One Firm Scales Back Riverfront Plans; Another Completes Eagles Island Purchase

By Cece Nunn, posted Oct 18, 2023
Developers have downsized their plans for a project on Point Peter, an area situated across the Cape Fear River from downtown Wilmington. (Photo by Michael Cline Spencer)
The development of Point Peter is not off the table for Kirk Pugh and his partners in KFJ Development Group, but Pugh said Wednesday they are still waiting on New Hanover County to make zoning decisions about the area.

Meanwhile, for a separate western Cape Fear Riverbank project, developer Bobby Ginn purchased nearly 19 acres at 105 and 125 Battleship Road Northeast on Eagles Island for $8 million on Oct. 3, according to property tax records.

Efforts to speak with Ginn on Wednesday were unsuccessful. His company, Ginn Corp., proposed a 290-bedroom hotel project on 14 acres at 125 Battleship Road in plans submitted to New Hanover County in 2021. Ginn's project does not require a rezoning from the county to move ahead, and as of Wednesday morning, Ginn had not filed a petition for voluntary annexation of the property into the city of Wilmington, according to City Clerk Penelope Spicer-Sidbury.

Wilmington-based KFJ Development wants to build a mixed-use development on 8 acres of Point Peter, an arrow point of unused property that juts into the Cape Fear and Northeast Cape Fear rivers across from northern downtown Wilmington.

Ginn's and KFJ's plans are examples of what prompted county officials to take a closer look at the western bank.

In KFJ's case, the partners have decided to scale back their previous ideas for what they want to build there, Pugh said Wednesday.

"The overall size and scope of the project was reduced substantially in our latest architectural renderings," Pugh said, adding that KFJ isn't currently sharing specifics or conceptual renderings with anyone.

KFJ Development has the Point Peter land, located at 1100 Point Harbor Road in New Hanover County, under contract.

Preliminary plans for the development had called for three multi-story towers, up to 24 stories; 550 condominium units, 300 apartments and commercial space, including a luxury hotel.

KFJ still wants to offer housing along with a retail or commercial component, but the overall size and height of the project is smaller in the group's current conceptual plans, Pugh said.

On Monday, the New Hanover County Board of Commissioners heard a presentation about the condition and environmental impacts of some of the undeveloped land on the western bank, comprised of nine privately owned parcels.

One of the staff's recommendations is to add a new riverfront-specific zoning district that would allow for limited uses by right and include a process where more intensive uses could be requested as part of a conditional zoning district. 

The board on Monday decided to opt for more research.
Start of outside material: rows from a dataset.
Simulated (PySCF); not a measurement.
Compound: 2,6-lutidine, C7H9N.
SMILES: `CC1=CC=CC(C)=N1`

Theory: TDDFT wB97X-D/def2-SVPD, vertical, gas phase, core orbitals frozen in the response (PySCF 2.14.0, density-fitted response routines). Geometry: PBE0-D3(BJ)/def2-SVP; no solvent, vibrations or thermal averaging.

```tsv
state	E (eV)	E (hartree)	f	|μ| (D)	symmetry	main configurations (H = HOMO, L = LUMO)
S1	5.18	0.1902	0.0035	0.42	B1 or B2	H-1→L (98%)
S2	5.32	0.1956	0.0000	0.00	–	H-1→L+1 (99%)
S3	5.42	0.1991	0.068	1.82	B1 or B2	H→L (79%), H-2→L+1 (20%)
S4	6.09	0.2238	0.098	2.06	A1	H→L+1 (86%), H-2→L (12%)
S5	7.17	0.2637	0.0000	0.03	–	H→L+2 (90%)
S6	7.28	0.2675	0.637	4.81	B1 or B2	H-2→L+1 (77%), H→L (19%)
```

"To better understand how the area could safely and strategically be developed, Commissioners unanimously approved allowing Planning and Land Use staff to move forward with an additional study that looks at possible rezoning opportunities," stated a county news release recapping Monday's meeting.

KFJ's plan would need a rezoning to move forward from its current heavy industrial designation. It's this potential new zoning that KFJ has been waiting on, Pugh said, for more than two years. In the meantime, KFJ has removed 400 tons of garbage from Point Peter, Pugh said.

"We're still here," he said. "We're hopeful that the process will move along, but so far, it's been slow."